Snowflake Internal vs. External Staging
Question
Does Fivetran use internal or external staging for my Snowflake destination?
Environment
Destination: Snowflake
Answer
By default, Fivetran stages data using a Snowflake internal stage, also known as a user stage. In some situations, Fivetran uses external staging instead.
Fivetran uses external staging in the following situations:
- AWS PrivateLink connections: Snowflake internal staging is not supported when you use AWS PrivateLink to connect Fivetran to your Snowflake destination. For these connections, Fivetran uses Fivetran-managed buckets, such as Amazon S3 or Google Cloud Storage (GCS), to stage data.
- Google Cloud Private Service Connect connections: Snowflake internal staging is not supported for destinations that use Google Cloud Private Service Connect. For these connections, Fivetran uses external staging in GCS.

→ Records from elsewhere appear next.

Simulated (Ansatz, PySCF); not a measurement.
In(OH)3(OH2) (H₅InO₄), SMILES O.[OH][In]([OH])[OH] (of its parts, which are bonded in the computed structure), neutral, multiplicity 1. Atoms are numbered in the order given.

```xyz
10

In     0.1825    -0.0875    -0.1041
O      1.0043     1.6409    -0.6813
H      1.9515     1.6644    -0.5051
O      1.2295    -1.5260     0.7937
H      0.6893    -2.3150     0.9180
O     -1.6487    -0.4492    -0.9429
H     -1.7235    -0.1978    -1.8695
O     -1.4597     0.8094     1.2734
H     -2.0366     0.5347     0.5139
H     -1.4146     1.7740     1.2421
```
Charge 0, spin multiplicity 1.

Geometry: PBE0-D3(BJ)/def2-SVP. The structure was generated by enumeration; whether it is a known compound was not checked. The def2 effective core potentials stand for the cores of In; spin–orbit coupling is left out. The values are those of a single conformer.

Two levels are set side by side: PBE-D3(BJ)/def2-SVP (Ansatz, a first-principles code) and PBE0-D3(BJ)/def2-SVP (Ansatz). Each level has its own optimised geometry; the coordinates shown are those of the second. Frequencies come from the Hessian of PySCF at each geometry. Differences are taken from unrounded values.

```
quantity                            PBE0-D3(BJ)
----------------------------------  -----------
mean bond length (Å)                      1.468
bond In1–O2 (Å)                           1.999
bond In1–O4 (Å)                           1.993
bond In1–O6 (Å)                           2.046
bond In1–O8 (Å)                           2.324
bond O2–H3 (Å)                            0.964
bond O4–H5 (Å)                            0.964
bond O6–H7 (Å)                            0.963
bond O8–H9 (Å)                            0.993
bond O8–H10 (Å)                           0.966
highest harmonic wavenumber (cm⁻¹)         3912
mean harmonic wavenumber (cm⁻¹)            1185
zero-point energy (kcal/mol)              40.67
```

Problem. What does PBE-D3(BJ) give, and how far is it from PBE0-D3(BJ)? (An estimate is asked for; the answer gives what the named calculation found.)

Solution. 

- Memory constraints or connectivity issues: Fivetran may fall back to external staging in these situations to ensure uninterrupted data loading.
If you use AWS PrivateLink or Google Cloud Private Service Connect and observe that your Snowflake destination is loading data from an external Amazon S3 or GCS bucket, this is expected behavior and not a misconfiguration.
Fivetran manages the staging process regardless of which staging method is used. We encrypt staged data, generate temporary credentials when applicable, and automatically delete staged files after the data is successfully loaded into Snowflake.
Context
In Snowflake documentation, they note that bulk load is the most efficient way to load large volumes of data. For the insert-only initial sync, Fivetran leverages staging to load data from files in the staging area directly into the target tables using COPY commands.
For updates following the initial sync, we process the changes using controlled routines. We use staging to bulk load incremental changes into staging tables, followed by MERGE statements to apply the changes to the target tables. Since the data already resides in Snowflake, the merges are very efficient, allowing for high throughput.